Earlier this month, Kamleh Al-Yaseeni was supposed to accompany a friend to a hospice for the elderly in Damascus, where they both volunteered, but she changed her mind to stay home with her disabled son, friends and neighbors said. It was a decision that would cost both their lives.

The Syrian family died in an airstrike on the three-story building they lived in that also took out high-ranking Iranian military leaders responsible for conducting proxy operations in Syria and Lebanon.

Israel neither confirmed nor denied the strike, but Tehran cited the attack as the reason for last weekend’s missile-and-drone barrage, Iran’s first direct assault on the Jewish state.


With US officials saying that Israel carried out retaliatory strikes on Iran early Friday, the world is waiting to see whether more is to come or if the spiral of direct reciprocal actions stops here.

What is clear is that a central component of Tehran’s arsenal yet to be fully deployed is its proxy forces in Syria, Lebanon, Iraq, and Yemen, ready to take on a more prominent role if called upon.

What Tehran calls its “axis of resistance” has been a central focus of Israel’s military, which has made great efforts to hunt them down — as seen in Damascus and elsewhere.

Yet analysts agree their capabilities persist, and Iran’s proxy forces could still extract a high cost, ratcheting up the conflict at an increasingly parlous time for the broader Middle East.

“The greater the threat the more the axis is likely to respond forcefully and aggressively and in a coordinated manner,” said Dina Esfandiary, senior adviser on Middle East and North Africa at the International Crisis Group in London.

After Friday’s strike, “Tehran will have to rely on its proxies as much as possible” in order to keep the situation “manageable,” she said. “But miscalculation is possible and unpredictable in that scenario.”

Regardless of how any further direct confrontation between Iran and Israel plays out, Tehran is likely to lean more on its proxies to try to keep the conflict away from its territory, while Israel will surely continue to go after the threats at its borders. Above all that means Hezbollah, the Lebanese militia and political movement that is Tehran’s most important regional proxy force.

Early on Friday, Syria’s Defense Ministry said that Israeli missiles struck its aerial defenses in the south, causing only material damage. There was no comment from Israel, but it is no secret that operatives from Iran and Hezbollah are embedded in Syrian army units there, making them frequent targets for Israel.

The April 1 strike on the Damascus building was certainly a blow to both Iran and Hezbollah and a trigger for what many still fear: all-out war between Iran and Israel.

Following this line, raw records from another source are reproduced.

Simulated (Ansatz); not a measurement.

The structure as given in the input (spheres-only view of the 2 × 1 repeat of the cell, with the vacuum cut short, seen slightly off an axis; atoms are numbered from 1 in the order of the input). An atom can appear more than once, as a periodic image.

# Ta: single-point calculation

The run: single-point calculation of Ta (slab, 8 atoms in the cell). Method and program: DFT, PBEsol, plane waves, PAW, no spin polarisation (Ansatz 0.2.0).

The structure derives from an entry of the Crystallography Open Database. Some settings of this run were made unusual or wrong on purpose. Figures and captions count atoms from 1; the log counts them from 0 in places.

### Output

Al-Yaseeni, the widow of a former Syrian diplomat in her 70s, was with her son Naji on the first floor of the building just off Mazzeh Highway, one of the Syrian capital’s main thoroughfares.

In the apartment directly above, Iranian military leaders responsible for the Islamic Revolutionary Guard Corps’ elite Quds Force in Syria and neighboring Lebanon were holding an urgent meeting, according to people briefed about events on the ground.